Actually the double-click action is pretty rare nowadays, right? In particular, I use it a lot to select a word in a terminal, but most of the time when I am getting UI instructions it is from a website about how to use the website itself, and since that’s a website it has to be abstract enough to also make sense for mobile users.
Telling people to double click is, I think, mostly dead.
Sure, maybe the attacker can abuse the access privileges before you have a chance to revoke them. But it’s not exactly a smooth clickjacking.
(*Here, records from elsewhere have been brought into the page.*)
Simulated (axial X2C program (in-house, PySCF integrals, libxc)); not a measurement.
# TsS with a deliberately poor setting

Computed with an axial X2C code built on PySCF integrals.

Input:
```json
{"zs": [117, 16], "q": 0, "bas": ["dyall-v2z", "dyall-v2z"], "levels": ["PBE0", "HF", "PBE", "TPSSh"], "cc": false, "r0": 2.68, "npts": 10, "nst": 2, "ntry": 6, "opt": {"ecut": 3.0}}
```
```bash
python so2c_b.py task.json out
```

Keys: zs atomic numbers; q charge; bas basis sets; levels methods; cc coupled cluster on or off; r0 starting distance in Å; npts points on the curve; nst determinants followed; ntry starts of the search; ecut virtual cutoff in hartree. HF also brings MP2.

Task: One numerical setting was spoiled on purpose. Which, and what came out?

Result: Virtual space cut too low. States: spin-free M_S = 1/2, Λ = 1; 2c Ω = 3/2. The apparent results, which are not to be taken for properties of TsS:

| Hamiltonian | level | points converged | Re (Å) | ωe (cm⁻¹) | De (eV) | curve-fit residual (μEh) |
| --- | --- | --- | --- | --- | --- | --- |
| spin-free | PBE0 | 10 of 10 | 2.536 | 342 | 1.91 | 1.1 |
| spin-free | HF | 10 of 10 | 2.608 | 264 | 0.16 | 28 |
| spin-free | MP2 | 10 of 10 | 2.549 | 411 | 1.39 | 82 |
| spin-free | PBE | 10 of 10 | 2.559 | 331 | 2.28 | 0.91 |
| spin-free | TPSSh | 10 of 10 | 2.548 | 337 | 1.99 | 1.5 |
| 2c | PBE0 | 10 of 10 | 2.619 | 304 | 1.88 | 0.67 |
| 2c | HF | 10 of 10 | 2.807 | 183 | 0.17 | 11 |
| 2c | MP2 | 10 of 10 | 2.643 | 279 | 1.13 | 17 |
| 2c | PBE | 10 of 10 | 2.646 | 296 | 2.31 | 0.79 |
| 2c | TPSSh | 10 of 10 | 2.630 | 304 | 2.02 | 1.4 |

I’d start by changing the dimensions of the parent window (prior to redirecting to victim) to the size of the button on the target page - no need to show everything around it (assuming you can make it scroll to the right place). And if the OAuth redirects to the attacker page, it can restore the size to the original.
Back in the day, this trick was used for clickjacking Digg upvotes.
Not sure this would work with the exploit though.
Entirely separate, a common failure mode of dying mice is that they start generating spurious clicks. I've had a couple of logitechs do this to me. And the thing about scams is you can often legit make money off of very low success rates.
Speaking of things dying out, it's been so long since I used anything but a trackpad that I thought at first this was some strange claim about rodents!
- The page mostly loads
- An ad starts playing
- I attempt to hit "pause" while I go handle a thing or two [0]
- As I'm about to click "pause", the layout shifts to the left exactly enough for me to unmute the ad
- I immediately click again to stop listening to whatever scam is currently being peddled
[0] For some videos I like to read the description before watching. For all videos I like to make it as obvious as possible to Google that there isn't a real person watching the ad (browser not focused, ad muted, ...).